Skip to content

mzwaMoj/semantic-image-search

Repository files navigation

Semantic Image Search Project

This project provides a semantic image search application that allows users to search for images using natural language descriptions. The application leverages the CLIP (Contrastive Language–Image Pretraining) model to generate embeddings for both text and images, and uses FAISS (Facebook AI Similarity Search) for efficient similarity search.

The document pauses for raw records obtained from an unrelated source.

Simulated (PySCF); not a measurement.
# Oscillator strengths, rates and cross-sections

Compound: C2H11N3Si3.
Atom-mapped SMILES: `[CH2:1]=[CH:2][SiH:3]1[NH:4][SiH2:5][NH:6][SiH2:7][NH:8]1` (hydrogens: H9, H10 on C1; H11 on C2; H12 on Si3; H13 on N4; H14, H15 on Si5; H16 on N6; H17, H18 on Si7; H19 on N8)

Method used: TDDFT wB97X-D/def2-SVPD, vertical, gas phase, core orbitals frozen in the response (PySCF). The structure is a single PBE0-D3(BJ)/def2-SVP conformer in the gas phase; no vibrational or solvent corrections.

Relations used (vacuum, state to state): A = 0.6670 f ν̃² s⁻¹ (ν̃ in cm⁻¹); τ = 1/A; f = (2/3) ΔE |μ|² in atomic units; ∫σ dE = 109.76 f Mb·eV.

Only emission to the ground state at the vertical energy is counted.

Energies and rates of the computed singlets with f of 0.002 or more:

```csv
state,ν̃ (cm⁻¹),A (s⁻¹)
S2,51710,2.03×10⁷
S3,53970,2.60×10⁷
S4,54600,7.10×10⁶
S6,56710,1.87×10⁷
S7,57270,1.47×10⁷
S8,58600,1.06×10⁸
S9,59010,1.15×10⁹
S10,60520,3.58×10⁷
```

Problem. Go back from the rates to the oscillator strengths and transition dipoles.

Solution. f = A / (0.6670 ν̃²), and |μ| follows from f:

semantic-seach-images.-.snippets.mp4

Table of Contents

  1. Project Overview
  2. Installation
  3. Usage
  4. Configuration
  5. Project Structure
  6. Dependencies
  7. Troubleshooting
  8. License

Project Overview

The project consists of the following components:

  • Embedding Generation: Uses the CLIP model to generate embeddings for images and text.
  • Indexing: Creates a FAISS index for efficient similarity search.
  • Search Interface: A Gradio-based web interface for searching images using text queries.

The workflow is as follows:

  1. Generate embeddings for all images in a directory.
  2. Create a FAISS index using the embeddings.
  3. Use the index to search for images based on text queries.

Installation

Prerequisites

  • Python 3.9 or higher
  • pip (Python package manager)

Steps

  1. Clone the repository:

    git clone https://github.com/your-username/semantic-image-search.git
    cd semantic-image-search
  2. Create a virtual environment (optional but recommended):

    python -m venv venv
    source venv/bin/activate  # On Windows, use `venv\Scripts\activate`
  3. Install the required dependencies:

    pip install -r requirements.txt

Usage

1. Creating Embeddings and Index

Before running the application, you need to generate embeddings and create a FAISS index for your images.

  1. Place your images in a directory (e.g., dataset/images).

  2. Run the create_embeddings.py script:

    python create_embeddings.py --image_dir /path/to/your/image/directory

    Replace /path/to/your/image/directory with the path to your image directory.

    This script will:

    • Generate embeddings for all images in the directory.
    • Create a FAISS index and save it to the dataset/embeddings directory (as specified in config.py).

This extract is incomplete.